Monitor MySQL Galera Cluster from Split-Brain

I have another set of MySQL Galera Cluster running on Percona XtraDB Cluster which having 2 nodes with 1 arbitrator. In total, I do have 3 votes in the quorum. The expected problem when we have 2 nodes run in cluster is the possibility for this cluster to be split-brain if the arbitrator is down, followed by network switch down in the same time. This will surely bring a great impact to your database consistency and cluster availability.

To avoid this thing to happen, we need to closely monitor the number of nodes being seen by the cluster. If 3 nodes, it is normal and do nothing. If 2 nodes, we should send a warning which notify one server is down and if 1 node, shutdown the MySQL server so it will prevent for the split-brain to happen.

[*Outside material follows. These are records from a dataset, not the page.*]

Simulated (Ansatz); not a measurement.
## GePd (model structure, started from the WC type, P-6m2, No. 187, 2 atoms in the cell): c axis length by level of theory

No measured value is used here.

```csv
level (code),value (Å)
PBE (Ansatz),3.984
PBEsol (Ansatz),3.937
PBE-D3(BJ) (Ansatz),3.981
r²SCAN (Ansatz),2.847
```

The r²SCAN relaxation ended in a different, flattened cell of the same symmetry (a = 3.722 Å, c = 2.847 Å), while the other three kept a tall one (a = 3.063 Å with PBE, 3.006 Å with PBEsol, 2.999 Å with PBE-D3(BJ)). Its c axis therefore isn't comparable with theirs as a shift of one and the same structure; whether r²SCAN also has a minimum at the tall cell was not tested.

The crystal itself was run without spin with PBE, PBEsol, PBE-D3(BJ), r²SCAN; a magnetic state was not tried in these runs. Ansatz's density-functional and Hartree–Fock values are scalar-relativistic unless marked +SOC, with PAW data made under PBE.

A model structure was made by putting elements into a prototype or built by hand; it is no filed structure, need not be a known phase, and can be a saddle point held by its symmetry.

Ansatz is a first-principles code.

To check what is the number of node being seen by the cluster in MySQL Galera, we can use this command:

$ mysql -e "show status like 'wsrep_cluster_size'";
+--------------------+-------+
| Variable_name      | Value |
+--------------------+-------+
| wsrep_cluster_size | 3     |
+--------------------+-------+

We should create a BASH script which monitor and evaluate this value to the respective action.

1. First of all, install sendmail and mailx. We need this in order to send the alert via email:

$ yum install sendmail mailx -y

2. Make sure sendmail will be started on boot and we need to start the service as well:

$ chkconfig sendmail on
$ service sendmail start

3. Create the BASH script for this monitoring using text editor in /root/scripts directory named galera_monitor:

$ mkdir -p /root/scripts
$ vim /root/scripts/galera_monitor

And paste following line:

#!/bin/bash
## Monitor galera cluster size
 
## Where the alert should be sent to
EMAIL="[email protected]domain.com"
 
cluster_size=`mysql -e "show status like 'wsrep_cluster_size'" | tail -1 | awk {'print $2'}`
hostname=`hostname`
error=`tail -100 /var/lib/mysql/mysql-error.log`
 
SUBJECT1="ERROR: [$hostname] Galera Cluster Size"
SUBJECT2="WARNING: [$hostname] Galera Cluster Size"
EMAILMESSAGE="/tmp/emailmessage.txt"
 
echo "Cluster size result: $cluster_size" > $EMAILMESSAGE
echo "Latest error: $error" >> $EMAILMESSAGE
 
if [ $cluster_size -eq 1 ]; then
    /bin/mail -s "$SUBJECT1" "$EMAIL" < $EMAILMESSAGE
    /etc/init.d/mysql stop                    # stop the mysql server to prevent split-brain
elif [ $cluster_size -eq 2 ]; then
    /bin/mail -s "$SUBJECT2" "$EMAIL" < $EMAILMESSAGE
fi

4. Add the root login credentials into /root/.my.cnf so it can auto-login into mysql console:

[client]
user=root
password=MyR00tP4ss

5. Change the permission of /root/.my.cnf so it only accessible by root:

$ chmod 400 /root/.my.cnf

6. Change the permission of the script so it is executable:

 $ chmod 755 /root/scripts/galera_monitor

7. Add the scripts into cron:

$ echo "* * * * * /bin/sh /root/scripts/galera_monitor" >> /var/spool/cron/root

8. Reload cron daemon to apply changes:

$ service crond reload

Done. You should received an email every minutes if your cluster size has reduced to 2 and you should do something about it to bring the 3 nodes up. If cluster size is 1, then it will stop the mysql server from running.

Notes: You should NOT enable the cron if you re-initialize your Galera cluster, as it will keep MySQL stopping. This script is only suitable for monitoring production cluster.